REMEMBER Watercolour Challenge? This Channel 4 show was for me a shining light among daytime television’s dreary offerings. It seems now to belong to a more innocent age, even though it was broadcast only 15 years ago. Jerry Springer certainly hadn’t arrived here in those gentler days, writes Martin Urmson.
In case you didn’t see the programme, each week three amateur artists were set a painting task and a guest judge picked a favourite to proceed in the competition.
Some of these guests had dubious credentials (Timmy Mallett! Yes, I know he paints, but have you seen how?), though in the main it was well-judged.
A motherly Hannah Gordon, presiding, cooed “lovely” rather too often, but it was an educational experience, and charming and soothing at the same time.
Midweek afternoons weren’t very convenient for me so I religiously taped the show each week.
Eventually I had a stack of videos, but no longer any machine to play them. Ah, progress!
So I have prayed for its return, forlornly until now.
Because someone over at the BBC has been listening, and soon The Big Painting Challenge will be showing on prime time BBC One.
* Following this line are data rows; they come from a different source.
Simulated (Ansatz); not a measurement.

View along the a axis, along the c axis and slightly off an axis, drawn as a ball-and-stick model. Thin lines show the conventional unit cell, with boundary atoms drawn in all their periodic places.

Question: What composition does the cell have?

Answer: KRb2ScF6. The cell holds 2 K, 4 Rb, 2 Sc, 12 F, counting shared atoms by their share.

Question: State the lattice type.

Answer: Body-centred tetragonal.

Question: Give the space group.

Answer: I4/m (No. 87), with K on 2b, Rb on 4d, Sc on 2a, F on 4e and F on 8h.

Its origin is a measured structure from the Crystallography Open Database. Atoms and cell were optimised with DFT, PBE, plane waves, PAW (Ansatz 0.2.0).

I imagine the makers will have studied Watercolour Challenge while putting this series together, though the press blurb certainly doesn’t say so, and there are some differences.
These artists will have to demonstrate mastery of various media: oils, charcoal and chalk included. The hosts are Una Stubbs and Richard Bacon, with a couple of professional artists to back them up, and there will be an exhibition at Tate Britain at the end of it.
This all sounds great and I look forward to seeing it. And yet…and yet, I’m suffering from a surfeit of competitions. I worry that we are becoming infantilised, and without winners, losers and moments of dramatic suspense our attention can’t be held for an hour or so.
I have personal experience of prize competitions as an organiser which gave me some insight.
I decided, for all the usual reasons, to give a £500 prize to the winner of our Photogram Open competition last year.
It ensured we got lots of free publicity, certainly worth more than the prize money, and we even got entries from the USA and European countries which we weren’t expecting.
There was no submission fee, so no ‘lottery’ aspect to the prize, and I appointed a respected external judge.
I did all the right things, but there came the day when I had to stand up in front of a room full of deserving winners and announce just one name.
It felt like the most facile and irrelevant aspect to the whole show.